WEINER Lawrence
LAWRENCE WEINER
PARADIGMS SUITABLE FOR DAILY USE
suite de 2 affiches imprimées en sérigraphie par Air Gallery, Londres, 1986
publiée à l'occasion de l'exposition "Works from the Lawrence Weiner Poster Archive of the Nova Scotia College of Art and Design 1965-1986" du 23 avril au 18 mai 1986
texte de Rudi Fuchs, avril 1986
imprimées en sérigraphie noir et rose et noir et jaune sur papier kraft
les deux affiches sont pliées en 4, accompagnées d'un feuillet texte de Rudi Fuchs, réunis sous une enveloppe kraft imprimée en noir fermée par une attache parisienne
format affiches : 59,7 x 14,5 cm
format enveloppe : 22,8 x 32 cm
"The guerrilla fighter tells of Commander Che Guevara and General Giap, living off the land, moving amongst the peasants, in the field. In something like the same bold spirit of infiltration, the art of Lawrence Weiner has no definitive or preferred form of its own; the key lies in its content- no structuralism here -in what the isolated 'sentence' actually says.

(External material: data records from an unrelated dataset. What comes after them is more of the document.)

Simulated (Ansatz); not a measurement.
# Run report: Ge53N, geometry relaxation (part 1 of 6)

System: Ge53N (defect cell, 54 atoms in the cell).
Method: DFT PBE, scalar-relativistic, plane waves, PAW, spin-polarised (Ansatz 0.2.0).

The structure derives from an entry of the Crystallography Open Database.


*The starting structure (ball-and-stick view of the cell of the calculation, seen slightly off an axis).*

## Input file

Language is a true and mobile medium of adaptation and infiltration, nuance and shift— more so because the single word or simple sentence has no physical aesthetic. The word 'stone' just means stone, generically, whereas the image of stone comprises the representation of a particular stone, and is therefore, the product of choice, the preferred image... but I have no wish to be didactic!
The point of the matter is that, like the guerrilla, Lawrence Weiner's art is practical about matters of form, about the conditions in the field. Taking on a chameleon form his work can slip into and sustain its presence within the changing consciousness of a culture. Unlike the single painting, no single work of Weiner's seeks to ascertain the simple, personal form. It is in my view, important that art works retain in this way, their maximum discursive power and stay as vital arguments in a society which consumes art works as objects of desire. It is in this respect that I consider Lawrence Weiner to be one of the great artists of our time, sensitive to its mood and character, and reflecting it without reportage —eminently contemporary, and therefore, historically relevant to the highest degree."